By Alexander Ragir
July 10 (Bloomberg) -- The best trade in Brazil may be buying preferred shares of Petroleo Brasileiro SA, the nation's biggest company, and betting its common stock will fall after international investors pushed up prices 19 percent since March.
Common shares of the Rio de Janeiro-based company, the world's fourth-largest oil producer by market value, cost 22 percent more than its preferred, the biggest price difference since at least 1994, according to data compiled by Bloomberg. Petrobras, as the company is known, rose to a record in May after announcing the largest oil discovery in the Western hemisphere in three decades.
The expanding gap prompted hedge funds Ciano Investimentos Gestao, Mercatto Gestao de Recursos and Neo Gestao de Recursos to bet in the past three weeks that prices will converge. Petrobras, the most heavily traded Latin American company on the New York Stock Exchange, is controlled by the government, so common shareholders get no say in company decisions and a sale is prohibited by Brazil's constitution.
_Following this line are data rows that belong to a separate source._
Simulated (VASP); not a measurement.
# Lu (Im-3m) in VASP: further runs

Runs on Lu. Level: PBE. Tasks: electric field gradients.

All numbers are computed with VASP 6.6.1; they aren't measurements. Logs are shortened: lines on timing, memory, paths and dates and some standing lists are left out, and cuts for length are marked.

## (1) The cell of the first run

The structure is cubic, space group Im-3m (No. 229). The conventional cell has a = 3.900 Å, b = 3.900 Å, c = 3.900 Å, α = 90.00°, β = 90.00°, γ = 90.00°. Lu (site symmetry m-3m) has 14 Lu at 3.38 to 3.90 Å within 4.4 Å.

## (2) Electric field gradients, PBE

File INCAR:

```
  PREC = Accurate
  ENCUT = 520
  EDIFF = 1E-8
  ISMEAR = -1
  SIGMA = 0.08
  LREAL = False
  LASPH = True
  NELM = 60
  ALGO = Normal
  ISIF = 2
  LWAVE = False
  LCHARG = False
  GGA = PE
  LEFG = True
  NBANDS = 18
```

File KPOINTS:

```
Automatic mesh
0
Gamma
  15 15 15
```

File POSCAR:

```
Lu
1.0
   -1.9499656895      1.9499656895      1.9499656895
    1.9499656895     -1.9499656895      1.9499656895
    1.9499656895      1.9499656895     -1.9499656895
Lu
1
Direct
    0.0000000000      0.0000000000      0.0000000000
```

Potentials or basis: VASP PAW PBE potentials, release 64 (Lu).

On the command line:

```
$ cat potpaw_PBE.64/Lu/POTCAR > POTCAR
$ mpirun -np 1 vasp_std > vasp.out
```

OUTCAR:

``The premium for common shares isn't justified and we can't find any good reason that it widened so much,'' Felipe Taylor, a portfolio manager at Ciano Investimentos Gestao, the $142 million Sao Paulo hedge fund managed by former central bank chief economist Ilan Goldfajn. ``It's a good opportunity to short the common and buy the preferred.''
Short sellers borrow shares and sell them, hoping to replace the stock at a lower price and pocket the difference.
Investors outside Brazil mistakenly assume common shares of Petrobras are worth more than the preferred, even though the securities are virtually identical, according to Credit Suisse Group AG analyst Emerson Leite.
Biggest ADR
American depositary receipts on Petrobras common stock surged 81 percent in the past year, surpassing the 68 percent gain in the preferred ADRs. An average of 17.9 million common ADRs trade daily on the NYSE, more than double the preferred shares. That's the most of any Latin American company, according to data compiled by Deutsche Bank AG.
Petrobras's market value of $249.6 billion makes it the sixth-largest company in the world, according to data compiled by Bloomberg. The only bigger oil producers are Exxon Mobil Corp., based in Irvine, Texas, PetroChina Co., based in Bejing, and Moscow's OAO Gazprom.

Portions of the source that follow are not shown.